DR. MABUSE: THE GAMBLER (DR. Mabuse, der Spieler – Ein Bild der Zeit)
(director/writer: Fritz Lang; screenwriters: Thea von Harbou/based on the novel by Norbert Jacques; cinematographer: Carl Hoffmann; cast: Rudolf Klein-Rogge (Dr Mabuse), Bernhard Goetzke (Police Commissioner von Wenk), Aud Egede Nissen (Cara Carozza, exotic nightclub dancer), Paul Richter (Eddie Hull, idle rich man), Gertrud Welcker (Countess Told), Alfred Abel (Richard Fleury), Georg John (Pesch), Hans Adalbert von Schlettow (Georg, the Chauffeur), Grete Berger (Fine, a servant); Runtime: 270; MPAA Rating: NR; producer: Erich Pommer; Kino; 1922-silent-Germany-in German with English subtitles)
“Though disjointed and poorly paced and the plot makes little sense, there are inspirational moments throughout.“
Reviewed by Dennis Schwartz
Dr. Mabuse is issued in two parts. Director Fritz Lang (“Metropolis“/”Beyond the Door”/”Woman in the Moon“) cowrote with his wife Thea von Harbou this uneven silent crime thriller, shot as a Expressionist film, many consider as the first film noir. It’s based on the pulp novel by Norbert Jacques. Though disjointed and poorly paced and the plot makes little sense, there are inspirational moments throughout and the sets are first-class. Lang intended ‘Mabuse’ as a social commentary on the inflationary and decadent times, and to point out that the masses can be easily controlled by Machiavellian minds.
Dr. Mabuse (Rudolf Klein-Rogge), hiding behind the veneer of a respected psychoanalyst, is actually a master criminal and master of disguise and hypnotism. He takes advantage of the chaos in Berlin to commit daring crimes (such as a brazen train robbery, spreading counterfeit currency,card cheating, blackmail,using psychic powers to make his weak-minded rich vics obey his commands, and he kidnaps and imprisons the Countess Told-Gertrud Welcker-in a twisted sense of romance), until he becomes so drunk with power that he becomes insane. His many crimes baffle the earnest police chief, von Wenk (Bernhard Goetzke), who is saddled with not up to speed police methods.

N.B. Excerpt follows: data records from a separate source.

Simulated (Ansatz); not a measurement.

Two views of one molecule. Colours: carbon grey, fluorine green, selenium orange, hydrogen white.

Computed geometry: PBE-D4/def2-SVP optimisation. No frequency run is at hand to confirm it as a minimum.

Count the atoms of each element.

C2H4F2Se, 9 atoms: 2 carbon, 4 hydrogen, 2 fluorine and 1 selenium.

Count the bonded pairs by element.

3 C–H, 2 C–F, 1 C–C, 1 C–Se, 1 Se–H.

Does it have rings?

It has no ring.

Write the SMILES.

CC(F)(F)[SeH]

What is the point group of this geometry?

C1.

Mabuse moves seamlessly between lurid bourgeois gambling dens (where the idle rich look for thrills), the seedy prole establishments (such as the Folies Bergere, where his assistant Cara-Aud Egede Nissen-dances), the decadent continental set, and the world of international finance (Mabuse manipulates a stock-market crash).Though von Wenk recognizes that there’s one mastermind behind the crime wave, he can’t see through Mabuse’s disguises or overcome his psychic powers of mind control as evil runs rampant across the landscape.
Lang’s sequel The Testament of Dr. Mabuse (1933) is a much better film (the last film Lang made in Germany before fleeing the Nazis), as he corrected all the kinks from this first Mabuse film. He returned to Mabuse again for his final film in 1960, The Thousand Eyes of Dr. Mabuse.